This hourlong doc by Christopher Smith and Murete Mueller takes a look at the “tiny house” movement, in which people live in spaces under 200 square feet — often ones they’ve constructed with their own two hands.
The co-directors interview a bunch of tiny home proponents, exploring the small spaces they’ve carved out into an abode. The architectural and design work on some of these itsy-bitsy cottages can be quite elaborate and ingenious, with overlapping functions and uses.
But what makes “TINY” especially powerful is that it is also about a personal journey. The framing device for the story is that Smith, a rambling soul approaching 30, has bought a small piece of land in Hartsel, Colo., and plans to build a tiny home to place upon it. Mueller, his girlfriend and a writer, helps out with the construction but is ambivalent about the notion of living there.
“This is a story I told myself about home, and how I would find it,” Smith narrates.
Things don’t go so well. Despite having no construction experience, Smith thinks he’ll be able to build the house in three months. Instead, it stretches out to a year, with time and money both running short.
The plan is to build it onto a trailer, since the film instructs us that many municipalities have laws against building houses under a certain size. And this feeds into an aspect of the tiny home community; its ethos is a combination of Henry David Thoreau and Old West outlaw. They want to minimize their environmental impact, but beating the system is part and parcel of the appeal.

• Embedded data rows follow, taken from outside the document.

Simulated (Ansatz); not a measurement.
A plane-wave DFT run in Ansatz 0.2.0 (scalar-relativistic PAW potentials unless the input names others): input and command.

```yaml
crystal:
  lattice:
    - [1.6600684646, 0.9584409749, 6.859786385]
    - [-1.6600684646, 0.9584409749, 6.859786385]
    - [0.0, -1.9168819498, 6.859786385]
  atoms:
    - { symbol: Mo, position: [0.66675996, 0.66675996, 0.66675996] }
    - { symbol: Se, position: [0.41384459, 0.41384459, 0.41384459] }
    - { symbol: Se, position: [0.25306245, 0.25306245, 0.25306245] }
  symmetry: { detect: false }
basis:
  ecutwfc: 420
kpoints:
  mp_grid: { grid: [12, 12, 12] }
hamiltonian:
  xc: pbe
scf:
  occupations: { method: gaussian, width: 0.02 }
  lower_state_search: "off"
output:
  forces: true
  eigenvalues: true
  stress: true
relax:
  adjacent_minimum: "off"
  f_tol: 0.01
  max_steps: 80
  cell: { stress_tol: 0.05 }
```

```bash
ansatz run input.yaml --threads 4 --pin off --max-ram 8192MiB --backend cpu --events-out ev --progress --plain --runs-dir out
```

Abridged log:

The interviews with the various people living in tiny homes — a few as small as 89 square feet, or about the size of a walk-in closet in a modern house — are a high point. There’s no denying a certain self-satisfied smugness about a few of them, an eco-conscious holier-than-thou attitude. But for the most part, they’re people of conviction who felt compelled to challenge the orthodoxy of getting a high-paying job and buying a big house.
One woman who worked as a financial investment advisor says that life made her miserable while now she’s able to focus on what makes her happy: “Do you really want to spend your time working at a job you hate to buy crap that you can’t afford?”
But the filmmakers are not afraid to challenge the tiny home assumptions. While talking about his dream to have a small place in the mountains, Smith acknowledges that if everyone did this, there would be no empty land with which to fill the American Dream.
Most illuminating is the story of Jay Shafer, one of the founding lights of the tiny house movement, who made his reputation and his living designing small abodes in the 1990s. But now he’s older, married and has children, and they’ve moved into a place five times the size of his old home.
“It’s a lot easier to decide what you need when it’s just you. Then when you get married and have kids or if you have any sort of cohabitation going on, other people have a say in the way things are at home, too,” Shafer says.
It’s a tacit acknowledgement that tiny homes are something generally compatible only with people desiring solitude, though several tiny-home couples are depicted.
It’s a lovely looking film with gorgeous cinematography of the Colorado landscapes, and Timothy Cleary’s lyrical score of guitar and strings meshes perfectly with the film’s visual look and themes.
If I have a criticism to level at the film, it’s that “TINY” never quite gets into Smith’s head in a way that is truly satisfying. He and Mueller alternately turn the camera on each other for interviews, and while she expresses her inner thoughts well and vividly, Smith tends to come across as a dude who shrugs off the questions a lot.
But perhaps his quest to build a tiny home is meant to fill in the holes of his depictions. “Home is really a self-portrait,” he narrates, and this lovely documentary shows us that small houses can hold some really gargantuan ideas.